Keith Getty: Modern worship mov't is 'utterly dangerous,' causing 'de-Christianizing of God’s people'
“In Christ Alone” writer Keith Getty is warning church leaders about the modern worship movement, which he describes as one of “cultural relevance” that is “utterly dangerous” and is contributing to the “de-Christianizing of God’s people.”
In an interview with The Christian Post, Getty said many modern worship songs focus on emotionalism rather than sound doctrine and Scriptural truths. This, he said, leads to a generation ill-equipped to understand or defend the Christian faith.
“An authentic generation doesn’t begin with catharsis; it has to begin with an authentic picture of the God of the Bible,” he explained. “Over 75 percent of what are called the great hymns of the faith talk about eternity, Heaven, Hell, and the fact that we have peace with God. Yet, less than 5 percent of modern worship songs talk about eternity.”
“Many worship songs are focused on this Earth,” Getty said. “I believe that the modern worship movement is a movement for cultural relevance. It’s a de-Christianizing of God’s people. It’s utterly dangerous. I have no quibbles saying, ‘Enough is enough.’ This can’t happen to build an authentic generation.”
Keith Getty and his wife, Kristyn, are passionate about fostering a “reformation” in worship music: “Part of our campaign is to get our generation to know the great hymns of the faith,” Getty told CP. “It’s not about a fascination with the time period; it’s about writing music that explains the Gospel and is also beautiful art."
“Beautiful art lasts," he said. "At the end of the day, a song you sing for 50 years is more valuable than one you sing for 50 months. We live in the most exciting generation to be a Christian, but it’s also the most challenging generation. This idea that Christianity is cool or easy is not biblical. It’s a misnomer for our generation. Through music, we want to build deep believers who know and love Christ.”
In October, the Gettys released their latest album, Sing! An Irish Christmas – Live at the Grand Ole Opry House. Recorded live at the iconic Grand Ole Opry House in Nashville, Tennessee, the Gettys brought together a group of world-class guest artists to perform song selections that span across hundreds of years of celebration of Jesus' birth.

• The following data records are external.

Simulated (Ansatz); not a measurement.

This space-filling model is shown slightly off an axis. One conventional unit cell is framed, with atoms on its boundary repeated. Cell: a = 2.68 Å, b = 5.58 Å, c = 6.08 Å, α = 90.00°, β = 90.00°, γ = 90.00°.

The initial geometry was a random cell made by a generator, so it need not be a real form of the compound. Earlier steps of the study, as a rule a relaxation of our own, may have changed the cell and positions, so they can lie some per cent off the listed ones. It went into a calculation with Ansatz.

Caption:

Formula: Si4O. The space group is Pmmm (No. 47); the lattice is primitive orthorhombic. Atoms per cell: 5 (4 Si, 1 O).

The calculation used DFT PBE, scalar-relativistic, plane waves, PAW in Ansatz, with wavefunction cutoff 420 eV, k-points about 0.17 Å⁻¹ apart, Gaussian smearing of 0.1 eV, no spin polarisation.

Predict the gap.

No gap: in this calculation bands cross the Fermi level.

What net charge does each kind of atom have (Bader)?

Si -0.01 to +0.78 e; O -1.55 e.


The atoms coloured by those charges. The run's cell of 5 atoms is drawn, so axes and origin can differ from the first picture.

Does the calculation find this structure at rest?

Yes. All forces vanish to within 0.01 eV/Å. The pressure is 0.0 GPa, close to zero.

“We are promoting songs we want you to sing around your house and in your churches and for years to come,” the Northern Irish Christian singer shared. “The heart of this album is to get listeners to know and sing the great carols of the faith to themselves and as a family this Christmas.”
In the album, the Gettys present new interpretations on Christmas staples such as "Joy To the World," “Come Thou Long Expected Jesus,” and “Silent Night.” The songs will be performed live by the Gettys and friends on TBN's special "Sing! An Irish Christmas" airing this December.
Getty, who has been writing Christmas music for 10 years, said he is continually struck by the “pastoral” impact Christmas carols have on audiences.
“I look at people at a cold winters night huddled together and singing, ‘Come Thou Long Expected Jesus,’ and I wonder what sadness or disappointments they’ve had this year,” he shared. “What doctor’s news have they had this year; what person is no longer there this Christmas? What aspect of their life needs to know that, dear Christ will enter in?”
Other familiar songs such as “Silent Night” and “God Rest Ye Merry Gentleman” drive home the importance of the Sabbath, Getty said. “People in Manhattan on the 18th of December, for example, don’t understand rest. They’re trying to balance kids and church, family dysfunction and getting ready for Christmas. Sitting in the quiet, singing, ‘Silent Night,’ is so healing,” he stressed.
According to Getty, Sing! An Irish Christmas combines his love of his historic carols and passion for congregational singing.
“In a culture where marriage is in a state of confusion, children are growing up in dysfunction, and we can’t even have a frank discussion about social and political issues, what could be more radical than people gathering together to sing about the Christ-child?” he declared. “What could be more community building and affirming than the Good News of the Gospel?”
Three years ago, the Gettys — who this year won a Dove Award for Inspirational Album of the Year — launched the Sing! Conference to bring together worship leaders, pastors, and those involved in church music ministry to explore together the connection between music, theology, and artistry.
Now, the Sing! Conference is a global movement. This year, the couple hosted sell-out Sing! conferences at the Belfast arena in their native Northern Ireland, and another at Edinburgh's Usher Hall, marking the launch of the first Sing! global arena tour.
In August, the Sing! Conference in Nashville featured speakers John Piper, Joni Eareckson Tada, along with musical performances by the Gettys, Ellie Holcomb, and Trip Lee, among others. The three-day event saw over 13,000 attendees, nearly half of whom were younger than 40 years old.
“We think, after this year, with the number of universities getting involved, the Sing! Conference will be a majority under 40s conference,” Getty said. “There are 82 church music conferences in America and this is the largest. And this is the only one that doesn’t work with contemporary radio. We don’t use the lights-camera-action stuff of the previous generation. We’ve dumped all of that, yet we’re getting more under 40s of any church music conference.”
The success of the Sing! Conference with millennials, the songwriter noted, indicates younger generations are “less convinced by the seeker-sensitive purpose-driven hype of making Christianity seem cool.”
“They want to know, ‘is this true or not?’” he contended. “People think this conference is conservative and on one level it is, but on another level, the range of denominations attending is pretty broad. They’re all terrified of what the next generation is singing and don’t know what to do.”
“We don’t know all the answers,” Getty added, “but we’re trying to get people to sing doctrine and get hymn writers that are writing high-quality music with artistic merit.”